Chop one cup of the pecans into small pieces and add to the shortbread crumbs in a large bowl. Set aside.
In a small saucepan, heat together the cream, light corn syrup, and honey. Bring to a boil and pour over the chopped chocolate in a bowl. Let stand for one minute and mix to combine. Pour this mixture over the shortbread and pecans, and add the bourbon. Mix thoroughly.
Chill mixture for one hour in the refrigerator.
While mixture chills, slice a vanilla bean in half and scrape out the vanilla inside. Add to the sugar and mix together. Chop the remaining pecans finely and add to the vanilla-sugar. Set aside.
Form the chilled crumb mixture into small balls with a teaspoon and roll them through the pecan-vanilla-sugar. Enjoy immediately or store in a sealed container for up to 5 days.
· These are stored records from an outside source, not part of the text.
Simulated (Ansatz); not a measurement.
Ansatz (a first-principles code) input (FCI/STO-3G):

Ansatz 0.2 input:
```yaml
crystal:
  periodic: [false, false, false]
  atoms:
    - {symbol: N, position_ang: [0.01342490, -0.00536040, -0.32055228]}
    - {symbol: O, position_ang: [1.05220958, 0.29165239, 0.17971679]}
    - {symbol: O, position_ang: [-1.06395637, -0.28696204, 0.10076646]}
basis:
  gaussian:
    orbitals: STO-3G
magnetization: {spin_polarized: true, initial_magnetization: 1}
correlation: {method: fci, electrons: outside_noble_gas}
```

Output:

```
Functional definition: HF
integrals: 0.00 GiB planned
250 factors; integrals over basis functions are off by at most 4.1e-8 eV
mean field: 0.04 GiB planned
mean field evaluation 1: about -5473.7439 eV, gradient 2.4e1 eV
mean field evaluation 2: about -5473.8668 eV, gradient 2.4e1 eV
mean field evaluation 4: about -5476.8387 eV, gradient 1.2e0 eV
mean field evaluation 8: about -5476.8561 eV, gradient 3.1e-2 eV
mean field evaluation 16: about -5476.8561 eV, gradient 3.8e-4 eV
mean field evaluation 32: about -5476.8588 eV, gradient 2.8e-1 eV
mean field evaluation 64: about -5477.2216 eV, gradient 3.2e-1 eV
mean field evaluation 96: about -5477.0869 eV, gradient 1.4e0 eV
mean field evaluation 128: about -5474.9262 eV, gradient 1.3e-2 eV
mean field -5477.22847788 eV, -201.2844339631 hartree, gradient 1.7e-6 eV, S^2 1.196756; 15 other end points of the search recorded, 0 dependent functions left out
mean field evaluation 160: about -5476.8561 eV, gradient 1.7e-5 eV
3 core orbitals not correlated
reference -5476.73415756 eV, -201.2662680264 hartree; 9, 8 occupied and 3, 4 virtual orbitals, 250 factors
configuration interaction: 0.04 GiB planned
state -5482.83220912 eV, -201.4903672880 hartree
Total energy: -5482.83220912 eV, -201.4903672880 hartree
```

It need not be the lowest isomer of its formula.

“My grandmother lived down the street from Churchill Downs and worked in the gift shop for 15 years,” recalls Brian Vaughn, the chef and owner of Bistro CV and LOW in Steamboat Springs, CO. “As a kid and teenager I’d be watching the race from the infield and as I got older would join my parents in the grand stand.” Both of Vaughn’s parents are Kentuckians -- his mom’s side was in the bourbon business; his dad’s side were tobacco and dairy farmers. He says time on the family farms has definitely influenced his cooking, especially the Southern-inspired menu at Low.
4 avocados, seed and skin removed
1 ounces lime juice
¾ ounces lemon juice
¼ ounces buttermilk
¼ ounces raw garlic
1 jalapeno, seeded
6 ounces cheddar cheese
4 ounces Dukes mayonnaise or aioli
12 ounces canned pimientos, drained
¼ ounces hot sauce
¼ ounces Worcestershire
4 ounces cream cheese
2 cups panko
2 cups cornmeal
¼ cup ranch dressing powder
2 cups buttermilk
5 green tomatoes
1 pound pork belly
¼ pound of kosher salt
¼ pound brown sugar
For the avocado dressing: blend the avocados, lime juice, lemon juice, buttermilk, garlic, jalapeños, and salt in a food processor.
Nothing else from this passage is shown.